St. Joseph gets ready to launch

You can call the Pony Express historic, romantic and epic. Just don’t call it innovative.
St. Joseph’s history is filled with tales of daring riders heading off into the sunset, mochilas stuffed full of correspondence. The undercurrent is a little less epic. The business model favored carrying mail on horseback while others were connecting telegraph wires.
The demise of the Pony Express, followed by Kansas City’s success in building the first rail bridge over the Missouri River, left an impression that St. Joseph was always one step behind.

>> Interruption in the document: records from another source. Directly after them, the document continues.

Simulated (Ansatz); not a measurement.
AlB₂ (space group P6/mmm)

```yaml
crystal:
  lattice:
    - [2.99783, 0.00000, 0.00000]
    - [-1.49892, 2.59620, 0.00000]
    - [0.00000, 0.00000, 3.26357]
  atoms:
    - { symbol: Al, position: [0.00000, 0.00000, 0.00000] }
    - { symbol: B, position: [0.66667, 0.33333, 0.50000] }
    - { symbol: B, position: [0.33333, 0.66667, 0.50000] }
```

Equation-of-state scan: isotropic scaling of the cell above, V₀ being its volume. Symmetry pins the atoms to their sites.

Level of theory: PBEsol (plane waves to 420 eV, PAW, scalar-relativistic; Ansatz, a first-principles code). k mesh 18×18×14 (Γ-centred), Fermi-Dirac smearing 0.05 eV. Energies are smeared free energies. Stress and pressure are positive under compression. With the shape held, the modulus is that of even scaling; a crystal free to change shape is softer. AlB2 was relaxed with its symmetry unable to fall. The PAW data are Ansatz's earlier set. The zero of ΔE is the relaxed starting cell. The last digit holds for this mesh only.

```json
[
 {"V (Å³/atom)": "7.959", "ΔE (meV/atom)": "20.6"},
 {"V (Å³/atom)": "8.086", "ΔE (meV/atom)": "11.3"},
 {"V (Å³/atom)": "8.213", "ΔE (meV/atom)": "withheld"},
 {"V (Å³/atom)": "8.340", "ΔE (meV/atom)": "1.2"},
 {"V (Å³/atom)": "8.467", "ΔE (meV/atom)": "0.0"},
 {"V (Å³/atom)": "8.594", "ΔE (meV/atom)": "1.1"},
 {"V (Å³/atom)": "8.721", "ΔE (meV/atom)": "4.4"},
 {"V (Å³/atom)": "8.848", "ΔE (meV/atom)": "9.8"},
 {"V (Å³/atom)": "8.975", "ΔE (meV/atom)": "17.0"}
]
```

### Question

That’s unfair. In reality, St. Joseph’s economy did just fine for a number of years without becoming a haven for technology or innovation. It was easier to chase factories and leave the new things to the coastal areas, first with Bell Labs in New Jersey and then with Silicon Valley in California. St. Joseph, like the rest of flyover country, missed the party.
Now, it becomes important to knock on that door — or maybe kick it in. Small businesses drive job growth and young people crave high-tech career opportunities.
St. Joseph needs something like the Launch Pad, a hub for innovators, entrepreneurs, and remote professionals located in the Felix Street parking complex. For several years, this underutilized parking structure generated expectations that Downtown St. Joseph would attract a grocery store.
Instead, we get something better. The Launch Pad, developed through the cooperation of the St. Joseph Chamber of Commerce, Mosaic Life Care, the Show-Me Network and the Missouri Technology Corporation, provides resources and collaborative opportunities for entrepreneurs.
We’ve seen it happen in other places. A concept becomes a start-up. A start-up turns into a successful business. The business, at least in a small way, proves transformative.
For too long, St. Joseph was viewed as a community more interested in an outdated bridge than transformation. Maybe that’s unfair, but perception becomes reality. It matters because people choose where they want to live as much as where they want to work.
Even those who did innovate, like William Goddard, did their best work elsewhere. Goddard, who was born in St. Joseph, was part of a team of engineers that invented a magnetic disk storage device for IBM Labs in the 1950s. Goddard, who died in 1997, is a member of the National Inventors Hall of Fame.
Maybe the next inventor won’t just be from here. Maybe this person will build something new, disruptive and transformative — right from the Launch Pad in Downtown St. Joseph.